ESCO 2.0
In June 2005, the GAO released a report, “Energy Savings: Performance Contracts Offer Benefits, But Vigilance Is Needed To Protect Government Interests.” The Office of the Under Secretary of Defense for Technology, Acquisition, and Logistics agreed with the GAO findings. “While these complicated contracts are structured to ensure that savings will exceed costs,” the DOD noted, “we recognize that our measurement and verification procedures must be improved to confirm estimates with actual data.” Unverified savings, often stipulated rather than proven, do not put more oil in the ground, take CO2 out of the air or reduce operating budgets
The GAO ESPC study brings into question whether or not there is sufficient data to prove that the gains delivered by ESCOs are sustainable over time. The study further questions the practice of having ESCOs monitoring and validating the performance of their own projects.

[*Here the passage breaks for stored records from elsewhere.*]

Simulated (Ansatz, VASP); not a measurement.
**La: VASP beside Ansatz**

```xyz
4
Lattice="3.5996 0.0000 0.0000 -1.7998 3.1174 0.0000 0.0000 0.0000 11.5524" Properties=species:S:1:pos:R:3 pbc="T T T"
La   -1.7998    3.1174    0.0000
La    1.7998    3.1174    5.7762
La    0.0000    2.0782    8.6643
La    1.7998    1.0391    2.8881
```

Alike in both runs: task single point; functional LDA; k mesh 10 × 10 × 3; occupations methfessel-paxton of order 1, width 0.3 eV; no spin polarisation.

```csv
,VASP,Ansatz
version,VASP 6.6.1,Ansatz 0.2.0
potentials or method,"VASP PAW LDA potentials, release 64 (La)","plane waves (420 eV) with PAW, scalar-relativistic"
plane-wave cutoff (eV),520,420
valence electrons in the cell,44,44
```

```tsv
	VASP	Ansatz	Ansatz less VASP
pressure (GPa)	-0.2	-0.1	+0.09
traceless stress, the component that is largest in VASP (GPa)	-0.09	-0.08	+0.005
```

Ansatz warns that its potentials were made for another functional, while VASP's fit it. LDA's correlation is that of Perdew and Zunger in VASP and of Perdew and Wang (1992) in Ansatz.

In fact, most buildings and facilities exhibit the same basic limitations with respect to energy conservation and optimum maintenance. US Federal studies show that major and minor building systems routinely fail to meet performance expectations, and these faults often go unnoticed over time. The functions of a building, the number of tenants, and the configuration of the space change over time in unanticipated manners that adversely affect the systems that control building performance.
Surprisingly, almost all buildings, building complexes, and systems inside buildings still operate in a disconnected, stand-alone manner. Proprietary systems result in buildings that needlesly waste energy. Recent studies have found that roughly 30% of LEED certified buildings perform substantially better than anticipated, while 25% perform substantially worse than anticipated. In general, LEED certified buildings perform 25-30% better than non-LEED certified buildings with regards to energy use. It is ultimately difficult or impossible for customers to construct a single integrated picture that correlates energy usage and maintenance costs to control system performance, space usage, conservation measures, and the behavior of those using the facility space.
A more recent phenomenon is the concept of combining the benefits of performance contracting with the benefits of green buildings, affectionately described as green performance contracting. The reason the concept makes sense is because for green buildings, the costliest pre-requisites to meet are usually the energy efficiency requirements. The LEED rating system requires buildings to be benchmarked using the EPA EnergyStar system. The minimum score to meet the LEED prerequisites is a score of 75 or greater (meaning the building is in the top 75 percentile of benchmarked buildings). Since performance contracting attempts to find all the sources of energy waste, then a building that has gone through the performance contracting process should meet the LEED prerequisite.
Green performance contracting can be used to achieve sustainability goals in new building design and construction as well as in existing buildings. New Buildings: Higher-efficiency choices are compared to the modeled performance of the as-designed less-efficient building. Applying performance contracting to buildings being designed and built is the perfect cure for pressure to “value engineer” the efficiency and sustainability out of new buildings as they are designed. In new buildings, performance contracting bridges the gap between the first-cost and life-cycle-cost perspectives by using long-term energy savings to pay for the incremental first-cost of high-efficiency measures.
Existing buildings: Green performance contracting provides a mechanism for implementing and financing the building’s efficiency and sustainability upgrades, including improved operations. Achieving sustainable building performance in existing buildings can be done at reasonable costs. If needed, system or building upgrades can be spread out over time and implemented when capital dollars become available.
Green performance contracting provides comprehensive integrated solutions to a wide variety of building, site and infrastructure improvements, and it allows building owners to pay for these building sustainability improvements, including capital improvements or renewable energy, with funds in the organization’s expense budget.
The result is a better performing building along with all the public relations and marketing benefits of green buildings.